As of September 30th , the law now requires that: “If the person or business providing the notification was the source of the breach, an offer to provide appropriate identity theft prevention and mitigation services, if any, shall be provided at no cost to the affected person for not less than 12 months, along with all information necessary to take advantage of the offer to any person whose information was or may have been breached if the breach exposed or may have exposed personal information defined in subparagraphs (A) and (B) of paragraph (1) of subdivision (h).” (emphasis added). Cal. Civ. Code § 1798.82(d)(2).

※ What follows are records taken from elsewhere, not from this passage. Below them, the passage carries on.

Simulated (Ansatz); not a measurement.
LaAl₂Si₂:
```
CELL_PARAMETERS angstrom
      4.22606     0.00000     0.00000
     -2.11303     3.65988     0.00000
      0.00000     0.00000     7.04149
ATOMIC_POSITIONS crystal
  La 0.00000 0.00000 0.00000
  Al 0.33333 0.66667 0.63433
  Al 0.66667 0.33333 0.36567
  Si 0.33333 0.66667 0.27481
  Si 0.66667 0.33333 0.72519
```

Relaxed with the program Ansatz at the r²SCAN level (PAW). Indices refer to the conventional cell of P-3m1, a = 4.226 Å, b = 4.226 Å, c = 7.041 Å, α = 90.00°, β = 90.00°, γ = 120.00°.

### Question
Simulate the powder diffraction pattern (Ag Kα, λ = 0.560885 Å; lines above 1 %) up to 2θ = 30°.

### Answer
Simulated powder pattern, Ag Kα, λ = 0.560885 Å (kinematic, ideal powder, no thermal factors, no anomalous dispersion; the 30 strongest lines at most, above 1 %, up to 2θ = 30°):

Relying on basic principles of statutory construction, the phrase “if any” modifies “an offer to provide appropriate identity theft prevention and mitigation services.” Accordingly, the most reasonable interpretation of the statute is that if a breached entity chooses to provide identity theft prevention and mitigation services, then it must meet certain requirements under California law. These requirements include:
- providing the services for at least 12 months;
- for free; and
- notifying the California recipients of such services how they can take advantage of the free offer.
As a practical matter, companies that offer such mitigation services typically already do so under these conditions, and the effect of this latest amendment likely will be minimal.
Adding further support to this interpretation is a prior version of the bill which would have provided for the mandatory offering of identity theft prevention and mitigation services if the breach involved specific personal information. This provision was quickly changed to include the “if any” language and to remove the mandatory offering requirement, proving that California is not quite ready to be the first state to legally mandate credit monitoring or identity theft protection services after a data breach.